The fallout from the March arrest of 30 women's rights protesters at the State Capitol is still filtering through the court system nearly a year later.
The latest case revolves around an email. It arrived in Commonwealth's Attorney Michael Herring's inbox on March 13 and claimed to be from the head of the Capitol Police, Col. A.S. Pike. It contained a link to a Style Weekly Back Page opinion piece deriding the 30 protesters' arrests.
An accompanying note purporting to be from Pike read: "We're getting clobbered in the court of public perception. Let's end all this and drop all the charges," according to an affidavit sworn out by a state police special agent.
The email was sent through StyleWeekly.com, which allows readers to share stories through email by entering their addresses (in this case, the sender could simply punch in Pike's) and the addresses of chosen recipients.
But the email didn't come from Pike. According to the affidavit, agents traced the email to the computer of Virginia Commonwealth University student Chris Hawkins, one of the 30 demonstrators arrested March 3 and charged with trespassing and unlawful assembly. In April, agents showed up at Hawkins' off-campus apartment with a warrant and strip searched him before going through his and his brother's belongings, he says.
According to the search inventory filed with the court, authorities left with two laptop computers and two cell phones. Ultimately, Hawkins was charged with three misdemeanors: identity theft, making an unauthorized copy of computer data and impersonating a police officer.

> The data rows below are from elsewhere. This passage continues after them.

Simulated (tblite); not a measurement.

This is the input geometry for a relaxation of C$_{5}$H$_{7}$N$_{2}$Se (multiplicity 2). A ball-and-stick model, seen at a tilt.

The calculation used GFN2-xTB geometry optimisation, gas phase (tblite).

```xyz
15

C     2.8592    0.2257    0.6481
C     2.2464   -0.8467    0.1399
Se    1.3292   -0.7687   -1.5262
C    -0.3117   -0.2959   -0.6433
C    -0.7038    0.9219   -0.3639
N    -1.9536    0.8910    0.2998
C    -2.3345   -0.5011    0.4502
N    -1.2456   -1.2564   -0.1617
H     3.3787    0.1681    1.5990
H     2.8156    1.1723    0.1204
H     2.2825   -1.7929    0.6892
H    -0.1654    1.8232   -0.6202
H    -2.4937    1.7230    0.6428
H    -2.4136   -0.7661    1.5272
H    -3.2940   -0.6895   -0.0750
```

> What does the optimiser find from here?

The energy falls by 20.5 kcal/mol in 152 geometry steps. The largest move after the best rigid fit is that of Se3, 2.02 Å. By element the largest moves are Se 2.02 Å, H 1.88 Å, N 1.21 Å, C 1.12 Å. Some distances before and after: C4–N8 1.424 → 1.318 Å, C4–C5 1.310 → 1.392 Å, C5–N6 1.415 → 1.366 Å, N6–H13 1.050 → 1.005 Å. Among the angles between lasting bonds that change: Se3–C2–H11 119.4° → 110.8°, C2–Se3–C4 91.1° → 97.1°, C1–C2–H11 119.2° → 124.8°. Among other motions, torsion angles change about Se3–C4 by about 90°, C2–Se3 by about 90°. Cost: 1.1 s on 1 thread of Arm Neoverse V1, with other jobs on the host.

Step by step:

Hawkins maintains his innocence. He says at the time he regularly let fellow protesters use his computer. He assumes a fellow activist sent the email as a joke.
But last week Hawkins says he was bullied by prosecutors into accepting a plea deal in exchange for not bringing felony charges against him. Hawkins, who has 10 days to appeal the decision, faces eight days in jail and three years of probation under the terms of the plea.
Meanwhile, Hawkins says police who investigated the email referred to the whole thing as a "joke" during interviews.